Strawberries

Careful mulching over the winter will protect strawberry plants and insure good health and a good yield next year.

Strawberry plantings must be mulched for winter protection to produce consistently in Nebraska. Mulching reduces winter damage to the strawberry crown and flower buds.

Most unprotected strawberry cultivars are injured at 15 to 20 degrees, reducing flower production next year. Improved fruit quality, plant vigor, soil moisture conservation and weed control are all benefits from mulching that continues through next summer.

Protection for in-ground strawberry beds

To prevent damage, mulch plantings when fall temperatures begin to drop into the 20s, which usually happens around mid-November. Plants should be fully dormant before the mulch is applied; plant leaves will change from bright green to dull green or gray on dormant plants.

Apply a loose mulch layer, approximately four inches deep. Suitable mulches include wood chips, pine straw, evergreen boughs, straw, clean hay, chopped corn stalks or any loose mulch that will not compact heavily.

The mulch should remain on the strawberry plants until new growth begins next year, about mid-April. Blooming can be delayed by allowing the mulch layer to stay on the plants, thus reducing flower damage from late frosts, but waiting too long for removal will reduce yield.

Row covers are an effective alternative to mulch. Unlike straw mulches, light penetrates the row cover material, increasing the number of blossoms formed by the strawberry plants and, consequently, the overall yield. One disadvantage to floating row covers is that they accelerate flower development. Be prepared to protect blossoms from late frost.

As early spring flowers begin to bloom, remove the row covers or mulch to allow for pollination, but re-cover the plants at night when frost is predicted. Be sure to remove only enough mulch to expose the leaves. Place this excess mulch in the walkways between the plant rows. Partial removal of the mulch allows for plant development but delays blooming by keeping the soil cooler and slowing plant growth.

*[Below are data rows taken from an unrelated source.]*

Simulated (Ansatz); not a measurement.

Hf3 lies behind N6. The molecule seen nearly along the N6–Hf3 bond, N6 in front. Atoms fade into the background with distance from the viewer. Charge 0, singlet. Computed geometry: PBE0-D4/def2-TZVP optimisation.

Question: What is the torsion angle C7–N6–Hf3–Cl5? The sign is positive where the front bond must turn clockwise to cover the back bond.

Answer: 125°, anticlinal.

Protection for container plantings

Because plants growing in a pyramid, barrel or strawberry pot are elevated above ground level, and therefore are highly exposed to cold winter temperatures, additional winter damage can occur on roots, crowns and fruit buds. Extra care is necessary for above-ground plantings to provide adequate winter protection.

Pyramids should be mulched with 6 to 8 inches of straw after the soil is frozen.

Ideally, strawberry barrels should be moved to an unheated garage for the winter. If the barrel cannot be moved, protect plants by wrapping the barrel in burlap and stuffing it full of straw. However, even with careful mulching, some plant injury can be expected during severe winters.

Strawberry pots should be moved to an unheated garage for the winter.

Providing adequate winter protection for your strawberry planting is an important step that will aid in better fruit production next year.